And then there are those from nowhere; the ones who apparently had a midnight epiphany or had too much to drink and announced to the fam, “Hey, (hic) I’m going to run for president. (hic, hic)”  Maybe they get inspired by well-meaning friends like the people who suggest, “Hey you have a really great recipe for ribs.  You should open a restaurant.”  You know how that usually works out.  And thus we got Carly and Ben.  Carly Fiorina; there’s a great choice.  She drove that car called HP into a ditch so folks apparently wanted to see if she could run the train of the United States of America right off the rails.  A short while ago Carly announced that her campaign had been suspended, which is loser speak for – “I quit, because my rib recipe wasn’t worth a shit.”  Ben Carson is still hanging in there and for what reason only God and Ben know; and Ben is probably having conversations with God as I write this.  He seemed to be doing so well until he claimed that when he was a young man he had been offered a scholarship by West Point, which everybody knows doesn’t offer scholarships; well, everybody but Ben.  His star has dimmed but he’s still on the ballot.

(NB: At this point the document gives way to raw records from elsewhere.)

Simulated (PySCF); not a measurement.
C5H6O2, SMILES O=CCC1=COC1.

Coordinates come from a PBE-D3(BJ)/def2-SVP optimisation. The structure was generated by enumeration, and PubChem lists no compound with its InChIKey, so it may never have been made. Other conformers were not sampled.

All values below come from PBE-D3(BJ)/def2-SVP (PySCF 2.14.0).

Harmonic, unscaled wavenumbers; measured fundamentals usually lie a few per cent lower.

Sarah Palin; the gift that keeps on giving. She’s on board the good ship Trump.  God I love her.  She’s better than repeats of All in the Family.  From seeing Russia from her backyard to blaming Obama for the PTSD that she alleges caused her son’s domestic violence (even though the lad never saw a day of combat) she never fails to disappoint. People want her to go away.  I don’t.  Sarah has that rare ability to light up an otherwise drab day with a few rays of slapstick idiocy.  Why would Democrats want her to go away?  She’s the leach that sucks the life blood out of a candidate.  She’s low hanging fruit for late night talk show hosts and comedy writers.  Every Democrat in America should send John McCain a gift basket just for bringing Sarah out of the Alaskan Wilderness. 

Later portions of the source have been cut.